MAINT: cleanup np.average #7382

ahaldane · 2016-03-05T21:37:04Z

These changes to np.average were suggested by @mhvk in #5706.

Rather than only make the changes in np.ma.average, in this PR I'd like to first add them to np.average, so that we end up with a situation where np.ma.average and np.average are more or less copies.
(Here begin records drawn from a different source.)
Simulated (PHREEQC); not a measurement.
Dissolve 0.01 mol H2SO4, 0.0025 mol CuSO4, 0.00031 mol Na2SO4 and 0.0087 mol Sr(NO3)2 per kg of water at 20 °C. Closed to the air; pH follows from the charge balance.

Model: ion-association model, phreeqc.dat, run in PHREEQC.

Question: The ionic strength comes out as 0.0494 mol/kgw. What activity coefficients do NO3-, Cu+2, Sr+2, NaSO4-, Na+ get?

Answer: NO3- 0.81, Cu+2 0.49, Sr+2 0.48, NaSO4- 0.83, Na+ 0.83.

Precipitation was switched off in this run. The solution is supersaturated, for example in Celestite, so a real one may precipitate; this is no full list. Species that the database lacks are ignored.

mhvk · 2016-03-05T23:32:16Z

numpy/lib/function_base.py

@@ -898,15 +898,14 @@ def average(a, axis=None, weights=None, returned=False):
    TypeError: Axis must be specified when shapes of a and weights differ.

    """
-    if not isinstance(a, np.matrix):
-        a = np.asarray(a)
+    a = np.asanyarray(a)

    if weights is None:
        avg = a.mean(axis)
        scl = avg.dtype.type(a.size/avg.size)
    else:
        a = a + 0.0


I never liked lines like these much. I think the purpose is just to ensure a is float. How about

a = np.asanyarray(a, dtype=np.result_dtype(a, 0.))

This at least doesn't make a copy unless it is needed.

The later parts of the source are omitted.